Qwen3-4B Agent Trajectory (v27) Overview
This model, choco800/qwen3-4b-agent-v27, is a fully merged 4 billion parameter model fine-tuned from Qwen/Qwen3-4B-Instruct-2507 using Unsloth. Unlike adapter repositories, it provides merged weights, eliminating the need to load a separate base model.
Key Capabilities & Training Focus
The primary objective of this model's training was to significantly enhance multi-turn agent task performance, specifically within environments like ALFWorld (household tasks). The training methodology applied loss to all assistant turns in a multi-turn trajectory, enabling the model to learn and improve across several critical agentic functions:
- Environment observation: Interpreting and understanding the state of its surroundings.
- Action selection: Choosing appropriate actions based on observations and goals.
- Tool use: Effectively utilizing available tools to complete tasks.
- Error recovery: Adapting and correcting its trajectory when encountering errors.
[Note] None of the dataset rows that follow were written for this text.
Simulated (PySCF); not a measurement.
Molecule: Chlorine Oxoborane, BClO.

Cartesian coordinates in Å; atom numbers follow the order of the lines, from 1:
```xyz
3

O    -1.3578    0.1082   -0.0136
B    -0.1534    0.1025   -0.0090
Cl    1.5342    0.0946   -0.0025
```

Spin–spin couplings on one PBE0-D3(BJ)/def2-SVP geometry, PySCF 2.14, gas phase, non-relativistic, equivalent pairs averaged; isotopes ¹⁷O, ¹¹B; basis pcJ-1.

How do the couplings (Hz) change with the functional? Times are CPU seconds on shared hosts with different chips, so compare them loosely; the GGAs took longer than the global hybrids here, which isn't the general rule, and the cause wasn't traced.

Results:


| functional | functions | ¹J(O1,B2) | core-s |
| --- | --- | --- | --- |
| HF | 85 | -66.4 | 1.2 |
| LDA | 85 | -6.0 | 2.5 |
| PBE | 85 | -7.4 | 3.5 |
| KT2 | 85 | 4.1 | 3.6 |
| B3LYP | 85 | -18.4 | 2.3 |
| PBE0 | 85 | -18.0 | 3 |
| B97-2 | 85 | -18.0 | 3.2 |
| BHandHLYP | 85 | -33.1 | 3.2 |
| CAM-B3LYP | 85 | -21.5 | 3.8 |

Training involved a maximum sequence length of 8192 tokens over 1 epoch, with loss computed only on the assistant's responses, masking user prompts and observations.
Datasets and Licensing
The model was trained using several versions of the sft_alfworld_trajectory_dataset (v3, v4, v5) from u-10bei, all distributed under the MIT License. Users must adhere to both the dataset licenses and the base model's original Apache 2.0 terms of use.